Solar Farming Spreads to Appalachia
Ohio has reached a Turning Point with a solar-energy project that uses land that once was home to a strip mine.
Nearly 40 years ago, it was a strip mine used by the Central Ohio Coal Company. Now, 500 acres of land adjacent to The Wilds conservation park is set to house a $250 million, 49.9-megawatt solar array.
“We recognized the future when we established our state’s aggressive renewable portfolio standard, invested in the energy industry and eliminated taxes for new energy facilities to create jobs and grow Ohio’s advanced energy industry,” said Ohio Gov. Ted Strickland, nodding to an executive order he signed in September.
“Today,” he announced on Oct. 5, “the future has recognized Ohio.”
Placing land-hungry solar generation facilities on swaths of land already roughed up by mining is increasingly common in the Western United States, especially the sun-blessed Southwest, as our David Rosenfeld reported recently. “Existing transmission lines, available water and roads capable of supporting wide, heavy loads provide ready-made infrastructure,” he wrote. “And reclaiming land that’s already been disturbed will reduce permitting costs.”

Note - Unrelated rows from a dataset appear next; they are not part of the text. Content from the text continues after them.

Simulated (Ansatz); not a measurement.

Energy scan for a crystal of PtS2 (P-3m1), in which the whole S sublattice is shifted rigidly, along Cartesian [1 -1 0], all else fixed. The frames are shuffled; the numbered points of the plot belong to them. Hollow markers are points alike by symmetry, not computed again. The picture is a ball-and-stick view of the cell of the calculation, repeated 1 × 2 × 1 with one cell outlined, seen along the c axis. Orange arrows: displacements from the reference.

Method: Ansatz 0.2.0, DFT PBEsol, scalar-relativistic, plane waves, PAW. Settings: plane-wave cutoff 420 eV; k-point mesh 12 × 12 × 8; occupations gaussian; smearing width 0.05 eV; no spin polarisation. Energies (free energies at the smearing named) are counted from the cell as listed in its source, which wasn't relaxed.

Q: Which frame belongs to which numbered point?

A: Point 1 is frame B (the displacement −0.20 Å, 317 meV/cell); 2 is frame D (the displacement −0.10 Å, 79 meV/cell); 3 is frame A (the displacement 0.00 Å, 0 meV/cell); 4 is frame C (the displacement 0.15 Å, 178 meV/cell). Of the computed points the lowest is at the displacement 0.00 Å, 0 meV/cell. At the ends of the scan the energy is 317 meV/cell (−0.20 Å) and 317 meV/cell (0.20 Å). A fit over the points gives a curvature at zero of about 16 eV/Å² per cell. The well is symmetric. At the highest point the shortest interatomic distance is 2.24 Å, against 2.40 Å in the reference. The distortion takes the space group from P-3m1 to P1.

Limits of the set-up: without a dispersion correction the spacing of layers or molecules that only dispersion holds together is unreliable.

This Turning Point Solar project, however, is in Appalachia, known more for its coal mining detritus and less for its renewable energy portfolio. In Turning Point’s case, there was disturbed land aplenty: It’s going in on a mining site created by Big Muskie, one of the biggest mining machines ever created. Twice as much earth reportedly was removed for this mine than occurred during the building of the Panama Canal.
Turning Point also hosts another superlative: Backers say it would be the largest photovoltaic solar farm in the United States. In addition, prairie planting tests are currently being conducted in hopes that the fallow land under the solar panels into an organic carbon sink.
It also includes a manufacturing component — expected to provide more than 300 permanent manufacturing jobs — not included in most Western plans.
Pending approval by the state and local governments, two solar power manufacturers from Spain, Prius Energy and Isofoton, have agreed to open new manufacturing facilities to help construct Turning Point’s 239,400-panel solar array.
Turning Point Solar’s project developers, New Harvest Ventures and Agile Energy entered into a 20-year purchase agreement for the facility’s power with American Electric Power.